“One thing that has struck me traveling and working in India is the public recognition of the importance and value of infrastructure for natural resources.”

Benjamin Zaitchik, a professor in the department of earth and planetary sciences at Johns Hopkins University, focuses mostly on regional climate in his research, trying to understand the atmosphere, the climate system, and what factors drive and extreme weather events.

“We try to apply that knowledge to a number of application areas and work collaboratively with communities and stakeholders to understand the impacts and responses related to health, food security, water resources, and other issues,” he said. “My research group is currently working with water resource experts in India to connect with various governments and folks at the state level.”

He noted that his work has a very real need for work to be led by local experts in India to shape water and climate policy. “The solutions for India are going to be very specific to a particular region, especially when you bring agriculture into it,” he explained. “There is already a lot of good thinking going on about what could be done to reform these issues.”

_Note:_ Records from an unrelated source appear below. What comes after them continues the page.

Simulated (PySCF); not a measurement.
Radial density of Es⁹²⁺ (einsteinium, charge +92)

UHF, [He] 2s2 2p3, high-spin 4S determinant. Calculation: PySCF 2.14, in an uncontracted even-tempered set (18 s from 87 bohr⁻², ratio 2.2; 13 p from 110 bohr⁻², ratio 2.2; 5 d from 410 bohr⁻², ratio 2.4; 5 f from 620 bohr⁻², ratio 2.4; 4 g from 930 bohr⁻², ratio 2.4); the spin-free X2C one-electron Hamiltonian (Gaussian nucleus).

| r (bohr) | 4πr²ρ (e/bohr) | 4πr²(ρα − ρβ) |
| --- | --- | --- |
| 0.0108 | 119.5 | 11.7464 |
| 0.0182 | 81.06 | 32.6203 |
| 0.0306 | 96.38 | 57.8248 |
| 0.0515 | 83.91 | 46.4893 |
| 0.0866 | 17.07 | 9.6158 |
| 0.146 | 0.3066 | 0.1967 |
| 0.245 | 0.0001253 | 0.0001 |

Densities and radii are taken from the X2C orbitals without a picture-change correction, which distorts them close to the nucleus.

His own perspective brings knowledge from a country that faces similar climate issues, but where the solutions and dialogue around environmental reform are very different.

“I think the United States, where a lot of those investments in natural resources were made a long time ago, the infrastructure is taken for granted. There’s a recognition of the importance of things like access to clean water and sanitation, but it requires a directed conversation,” he said. “India has more recent and more rapid development, and it’s a conversation that just comes up more naturally than it does in the United States.”

The Issue with Water

Dr. Zaitchik’s current project is a USAID sponsored study with colleagues in India analyzing and quantifying groundwater resources in India—something he sees as one of the biggest resource issues in the world.

“We use a combination of models and satellite image analysis to understand how much water is being consumed, but also how we can incorporate satellite data to models of hydrology and water resources so we can get better estimates. These can be applied to scenarios for analysis,” he said. “We’re focused on both the impacts on resources and the implications of water resources for the massive drinking water supply initiatives currently going on in the country. For example, there’s a massive initiative underway to get piped water into more homes in rural areas.”

He noted that one of the biggest drains on resources is irrigated farming mixed with drought caused by shifting climate patterns. Lack of water and land degradation can cause erosion and potential desertification.

“If you can’t have access to water in these places, then you lose production and that has implications for cash crops and the local regional economy, and it has an impact on your local climate conditions,” Zaitchik said. “All of these potential follow-on effects from what happens when land management changes in response to a loss of water access are tremendous.”

“It can lead to significant social instability because populations shift away from areas where economies have been supported through irrigation,” he elaborated. “There’s also political instability associated with any attempts to regulate it. That’s highly controversial in both India and the United States.”

“The key is partnership, and it’s about finding the best way to collaborate.”

Zaitchik explained that water and climate projects are a great area for US-India collaboration because the United States has had the same emerging crisis. He references unsustainable groundwater pumping as something both countries have in common, and that each could learn from each other’s research.

Collaboration could be really powerful at this time in history. It’s an area where both countries are facing substantial stresses in their own ways, and both countries have tremendous capacity to address them,” he said. “It’s always so exciting to work in India because of the number of researchers and practitioners doing tremendous work to address these evolving crises. The ability of India and the US to be resilient to ongoing global change will be determinative of how the whole world deals with it.”